Mar 20, 2012

Vietnam - Ship industry hits choppy seas

Vietnam’s underdeveloped maritime industry and the Vinashin scandal are preventing the country from keeping foreign direct investment in the industry buoyant.

S.Y. Chan, Asia-Pacific regional manager of ship equipment manufacturer German-invested Van Der Velden Group, said he had come many times to hunt investment opportunities in Vietnam.

“But we haven’t made any investment decisions in the country as its maritime industry has developed very slowly without any investment priorities and the Vinashin scandal has also blighted our investment decisions here,” Chan told VIR at last week’s Asia Pacific Maritime Exhibition 2012 in Singapore.

Vinashin had a shameful history with total liabilities of VND86 trillion ($4.5 billion) uncovered in 2010, with its mismanagement making big headlines in foreign and local media, heating up National Assembly meetings.

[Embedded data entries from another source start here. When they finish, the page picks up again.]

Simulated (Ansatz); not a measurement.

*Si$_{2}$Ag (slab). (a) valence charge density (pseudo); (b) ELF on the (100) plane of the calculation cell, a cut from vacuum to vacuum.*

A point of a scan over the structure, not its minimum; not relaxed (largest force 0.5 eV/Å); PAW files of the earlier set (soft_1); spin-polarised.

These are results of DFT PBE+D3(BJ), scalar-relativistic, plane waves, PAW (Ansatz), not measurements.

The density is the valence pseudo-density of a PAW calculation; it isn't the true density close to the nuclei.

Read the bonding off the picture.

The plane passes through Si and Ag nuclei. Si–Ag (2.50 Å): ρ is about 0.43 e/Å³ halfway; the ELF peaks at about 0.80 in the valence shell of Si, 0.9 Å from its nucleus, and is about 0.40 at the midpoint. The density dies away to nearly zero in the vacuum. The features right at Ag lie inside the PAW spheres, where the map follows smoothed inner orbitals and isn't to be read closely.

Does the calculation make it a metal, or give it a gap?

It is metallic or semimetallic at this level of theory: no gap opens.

He said costs for constructing a factory in Vietnam were two or three times higher than in China or South Korea, with high taxes in Vietnam. “Not only my company, but also many of our foreign partners all say that it is quite unprofitable to invest into Vietnam’s maritime industry now.

How can the government protect foreign maritime investors’ benefits if its investment policies are now in favour of state-run enterprises like Vinashin, EVN (Electricity of Vietnam) or PetroVietnam, not foreign private ones like us?” Chan said.

Chan was just among representatives from 30 foreign maritime firms at the exhibition who told VIR Vietnam’s maritime industry was the “least attractive” in South East Asia.

No Vietnamese-invested maritime company could be found at this event while several hundreds of companies from regional countries like Malaysia, Singapore, Brunei, Indonesia, the Philippines and Thailand could be seen at the event. The representatives noted that though Vietnam had 320 wharves, these wharves were substandard, while foreign firms could benefit almost nothing from the government’s investment policy in terms of taxes and sites.

Gabriel Pozzer Kuhleis, condition monitoring engineer from Germany-based Pruftechik Group - which currently has a representative office in Vietnam, said this group’s revenue from selling maritime equipment in Vietnam occupied only nearly 3 per cent of its total revenues from the South East Asian maritime market.

“We have yet to decide when we will directly implement investment projects. We will wait until the market becomes more attractive,” Kuhleis said.